A longtime personal friend, mentor and teacher, he lived a long, full, rich life. Among his 50 documentaries, All My Babies (1953) for the Georgia Department of Public Health included a live birth to educate black midwives working in rural poverty in the deeply segregated south. I was privileged to travel with George to visit the family of Mary Coley, the midwife featured in the film, and of some of the babies she birthed.

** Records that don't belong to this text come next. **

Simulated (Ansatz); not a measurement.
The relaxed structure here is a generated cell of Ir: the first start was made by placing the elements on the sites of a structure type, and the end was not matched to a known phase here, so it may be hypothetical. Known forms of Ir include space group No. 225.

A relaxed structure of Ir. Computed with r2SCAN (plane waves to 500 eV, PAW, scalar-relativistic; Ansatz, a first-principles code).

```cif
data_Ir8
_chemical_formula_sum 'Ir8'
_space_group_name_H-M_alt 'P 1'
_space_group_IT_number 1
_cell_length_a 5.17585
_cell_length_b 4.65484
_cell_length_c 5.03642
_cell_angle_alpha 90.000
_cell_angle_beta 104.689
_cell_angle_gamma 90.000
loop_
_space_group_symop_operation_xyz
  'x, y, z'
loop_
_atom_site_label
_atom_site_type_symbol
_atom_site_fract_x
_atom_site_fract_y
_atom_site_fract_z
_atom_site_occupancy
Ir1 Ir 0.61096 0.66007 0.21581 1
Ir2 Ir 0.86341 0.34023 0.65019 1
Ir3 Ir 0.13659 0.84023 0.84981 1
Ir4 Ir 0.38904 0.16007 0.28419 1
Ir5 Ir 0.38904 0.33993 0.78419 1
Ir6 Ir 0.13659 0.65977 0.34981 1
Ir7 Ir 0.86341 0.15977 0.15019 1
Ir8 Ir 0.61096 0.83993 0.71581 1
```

George’s media activism was firmly rooted in community. The NYTimes:
Mr. Stoney had only recently joined the faculty of New York University’s film school in 1971 when he helped found the Alternate Media Center, a university project for training students and community members how to use video cameras, a technology that was new at the time. That project led to his interest in another newly emerging medium — cable television — and the opportunity its vastly expanded spectrum presented for grass-roots filmmaking.
With other media-savvy activists, including his Media Center co-founder, Red Burns, Mr. Stoney helped create the National Federation of Local Cable Programmers, which began lobbying industry and government regulatory agencies. If cable companies were going to put their cables beneath or above public streets, they argued, they should be required to give citizens a share of the new cable broadcast spectrum — public access. That requirement was added to federal communications law in 1984.
A few weeks ago friends sang for him at his Patchogue, Long Island, birthday bash. The annual summer gathering brought together family, friends, students and colleagues from around the world. From his hometown obit:
“George Stoney was one of the pioneers of documentary film, bringing his early work and training as a journalist to enrich the genre,” said Jane Daugherty, a family friend who teaches journalism at the University of Miami. “As a friend, more importantly, he was an inspiration: dedicated to social justice and to making public television and his films tools of democracy. He was also an extraordinary teacher at NYU and Stanford and in the larger community of filmmakers. He will be missed.” …
He was born in Winston-Salem in 1916. He graduated from Reynolds High School in 1933 and went to the University of North Carolina at Chapel Hill, where he graduated in 1937 with a bachelor’s degree in English and journalism.
“His father was a traveling preacher who did not make a lot of money,” Daugherty said, “so George quite literally worked his way through the University of North Carolina in the 1930s, sometimes sleeping in unheated attics of friends because he could not afford a rooming house or place in a dorm.”
In this 2012 POV interview he articulates his theory of documentary filmmaking, the same one he taught me nearly 30 years ago and the one that I have followed to this day. His legacy lives on in all of his students.